Search code examples
javascriptfilexmlhttprequestemojisurrogate-pairs

emoji surrogate string with Javascript. How to parse?


I want to express emoji with javascript. I have a file like...

:-),\ud83d\ude03
^^,\ud83d\ude03
^_^,\ud83d\ude03
:),\ud83d\ude03
:D,\ud83d\ude03

which contains key and emoji surrogate as value. I am going to read this and if input string matches with key, replace the word with those emoji.

i.e. type "^^" will be replace with smile mark.

But there is something weird, if I put those informations as object, it prints emoji well.

like...

this.emojiStore.osx = {
                //smile
                ':-)' : '\ud83d\ude03'
                , '^^' : '\ud83d\ude03'
                , '^_^' : '\ud83d\ude03'
                , ':)' : '\ud83d\ude03'
                , ':D' : '\ud83d\ude03'
                //frawn
                , ':(' : '\ud83d\ude1e'
                //crying
                , 'T^T' : '\ud83d\ude22'
                , 'T_T' : '\ud83d\ude22'
                , 'ㅜㅜ' : '\ud83d\ude22'
                , 'ㅠㅠ' : '\ud83d\ude22'
                //poo 
                , 'shit' : '\ud83d\udca9'
        };

and replace part looks like ...

this.value = emojiList[key];

But when I read infos from file, it print string like '\ud83d\ude22'.

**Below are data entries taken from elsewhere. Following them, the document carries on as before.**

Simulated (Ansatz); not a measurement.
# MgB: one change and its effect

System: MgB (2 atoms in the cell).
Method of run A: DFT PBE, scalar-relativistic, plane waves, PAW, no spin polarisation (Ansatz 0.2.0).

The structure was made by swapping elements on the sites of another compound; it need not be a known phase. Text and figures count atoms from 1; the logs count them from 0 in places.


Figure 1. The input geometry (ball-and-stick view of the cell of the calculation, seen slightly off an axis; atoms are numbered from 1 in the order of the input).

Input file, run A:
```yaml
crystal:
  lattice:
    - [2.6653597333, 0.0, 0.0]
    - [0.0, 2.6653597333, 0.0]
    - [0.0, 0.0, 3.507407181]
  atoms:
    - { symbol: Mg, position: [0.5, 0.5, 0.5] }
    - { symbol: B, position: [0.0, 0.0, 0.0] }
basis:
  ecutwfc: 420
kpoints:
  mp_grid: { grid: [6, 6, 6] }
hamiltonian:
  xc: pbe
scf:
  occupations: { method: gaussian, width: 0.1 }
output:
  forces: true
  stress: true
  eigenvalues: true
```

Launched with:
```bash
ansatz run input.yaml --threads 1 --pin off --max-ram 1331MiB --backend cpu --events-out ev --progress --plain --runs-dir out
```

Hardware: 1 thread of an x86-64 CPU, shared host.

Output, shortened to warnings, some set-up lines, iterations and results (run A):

How can I express surrogate string with js?(I do not want to use 3rd party libraries.)

FYI, js file and target file both encoded with UTF-8.

======== File Loading Part

function loadFile(url){
    var ret = {};
    var rawFile = new XMLHttpRequest();
//    rawFile.overrideMimeType('text/html; charset=utf-8');
    rawFile.open("GET", url, false);
    rawFile.onreadystatechange = function (){
        if(rawFile.readyState === 4){
            if(rawFile.status === 200 || rawFile.status == 0) {
                var allText = rawFile.responseText;
                var textByLine = allText.split('\n');
                for(var i = 0; i < textByLine.length; i++){
                    if(textByLine[i].trim().length < 1) continue;
                    var key = textByLine[i].split(',')[0].trim();
                    var value = textByLine[i].split(',')[1].trim();
                    ret[key] = value;
                }
            }
        }
    };
    rawFile.send(null);
    console.log(ret);
    return ret;
}

=========== Edited

I found a hint.

When I read from file it chnage \u to \\u, while when I read from text it maintains what it is.

i.e

  • file version : \ud83d\ude03 to \\ud83d\\ude03
  • script version : \ud83d\ude03 itself

So point is how to prevent it changes \ to \\.

I still do not find the answer though.


Solution

  • found the answer I guess.

    refer follow link : How do I decode a string with escaped unicode?

    function parseUnicode(str){
        var r = /\\u([\d\w]{4})/gi;
        str = str.replace(r, function (match, grp) {
            return String.fromCharCode(parseInt(grp, 16)); } );
        return str;
    }
    

    for reference, js String value can be different with the string what comes from a file. I made a function to check each character and result is different.

    function charAnalyst(str){
    
        var result = '';
        for(var i = 0; i < str.length; i++){
            var aChar = str.charAt(i);
            result += aChar;
            console.log(aChar);
        }
        console.log(result);
    }
    

    I hope this would be save your time :D